Marion B. GIDEON, Plaintiff and Respondent, v. George H. GIDEON, 3d, Defendant and Appellant.*
In respondent's divorce action an order pendente lite was made granting attorney fees of $275 to the wife's attorney. Thereafter, an interlocutory divorce in the wife's favor was set aside on a motion for a new trial on the ground that the trial court failed to make finding on the material issues of provocation and recrimination. Thereafter, on an order to show cause in re modification, an additional order for attorney fees of $300 was made which the appellant husband refused to pay, whereupon a writ of execution was issued. The defendant's motion to quash the execution was denied, and it is from this order that defendant appeals.
It is appellant's contention that the trial court's order modifying the original attorney order, ‘was in excess of the court's jurisdiction’, for the reason that ‘the original pendente lite order becomes merged in the Interlocutory Judgment and is thereafter void’, the interlocutory judgment having been set aside on a motion for new trial.
Section 137.3 of the Civil Code provides that ‘During the pendency of any action * * * for divorce * * * the court may order the husband * * * to pay such amount as may be reasonably necessary * * * for attorney's fees; and from time to time and before entry of judgment * * * the court may augment or modify the original award * * *. In respect to services rendered after the entry of judgment, * * * the court may award such costs and attorney's fees as may be reasonably necessary to maintain or defendant any subsequent proceeding therein, and may thereafter * * * augment or modify any award so made. * * * Any such order may be enforced by the court by execution’.
As said in the respondent's brief, ‘appellant's contention that the pendente lite order for attorney fees merges in the judgment would lead to an absurd result’, since, if the attorney fee was ordered paid in ten monthly installments, and judgment was entered within five months, ‘the result would be that the attorney would receive only one-half of his fee’. Such cannot have been the intent of the legislature.

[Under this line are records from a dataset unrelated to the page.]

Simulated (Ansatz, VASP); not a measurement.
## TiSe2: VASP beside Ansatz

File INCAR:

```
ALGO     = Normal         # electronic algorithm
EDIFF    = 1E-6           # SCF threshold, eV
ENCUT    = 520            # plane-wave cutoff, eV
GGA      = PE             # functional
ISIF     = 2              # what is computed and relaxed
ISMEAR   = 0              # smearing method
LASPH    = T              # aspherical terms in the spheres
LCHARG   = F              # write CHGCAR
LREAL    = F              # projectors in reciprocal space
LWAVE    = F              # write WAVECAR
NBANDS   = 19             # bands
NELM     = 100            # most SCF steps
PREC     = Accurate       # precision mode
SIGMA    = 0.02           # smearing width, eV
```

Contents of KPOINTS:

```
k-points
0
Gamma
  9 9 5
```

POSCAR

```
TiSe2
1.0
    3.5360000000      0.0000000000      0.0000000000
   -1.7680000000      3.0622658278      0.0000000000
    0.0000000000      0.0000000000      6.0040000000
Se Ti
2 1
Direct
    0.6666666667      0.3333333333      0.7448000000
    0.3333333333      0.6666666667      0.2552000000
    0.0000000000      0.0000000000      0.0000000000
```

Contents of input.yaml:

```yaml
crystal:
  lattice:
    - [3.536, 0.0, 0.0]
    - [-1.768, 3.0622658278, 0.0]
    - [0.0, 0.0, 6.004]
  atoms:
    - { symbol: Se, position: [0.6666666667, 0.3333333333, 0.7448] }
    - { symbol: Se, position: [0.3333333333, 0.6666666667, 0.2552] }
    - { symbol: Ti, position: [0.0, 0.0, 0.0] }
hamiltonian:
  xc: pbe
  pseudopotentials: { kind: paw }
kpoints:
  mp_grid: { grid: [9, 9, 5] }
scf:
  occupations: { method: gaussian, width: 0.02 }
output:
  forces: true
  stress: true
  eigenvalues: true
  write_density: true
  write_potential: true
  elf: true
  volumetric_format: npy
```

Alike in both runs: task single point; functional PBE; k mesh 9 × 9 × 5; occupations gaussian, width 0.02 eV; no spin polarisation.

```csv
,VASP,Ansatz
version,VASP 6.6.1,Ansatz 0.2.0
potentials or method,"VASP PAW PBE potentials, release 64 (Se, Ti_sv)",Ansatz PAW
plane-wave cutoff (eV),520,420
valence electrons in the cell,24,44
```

In the instant case the vacation of the interlocutory judgment cannot be deemed to have invalidated the previous order made for the payment of attorney fees which, as in other cases, could be modified as required. Moreover, as respondent points out, the later order ‘was not solely for the second trial, but was for other services rendered’ by the wife's attorney, such as opposition to the motion for new trial, taking of depositions, etc.
Appellant further contends that ‘where the wife has lost the judgment granted to her, * * * due directly, and only to the lack of skill of her attorney (in drafting the findings) it would certainly seem somewhat of an imposition upon the husband to compel him to reward said attorney with even more fees for her lack of skill’. The appellant also argues that there was misconduct on the part of the wife's attorney, and that the trial court made no determination of this issue. This latter statement is not borne out by the record, for in granting the motion for a new trial Judge Praeger found that ‘The affidavits that have been filed do not show any irregularity in the proceedings'. In respect to the findings, as pointed out in respondent's brief, these ‘are actually the findings of the court and not the findings of an attorney’. There is no substantial merit in appellant's contentions, nor is any reversible error disclosed by the record.
The notice of appeal states that appellant also appeals ‘from the prior order of said court dated March 3, 1955’ ordering said defendant to pay $300 to the plaintiff's attorney. As noted in the respondent's brief, this order was entered March 7, 1955, while the notice of appeal was filed September 1, 1955, more than the 60 days allowed for the filing of an appeal.
The order of July 7, 1955, denying the motion to quash execution is affirmed, and the attempted appeal from the order of March 7, 1955, is dismissed.
WHITE, P. J., and FOURT, J., concur.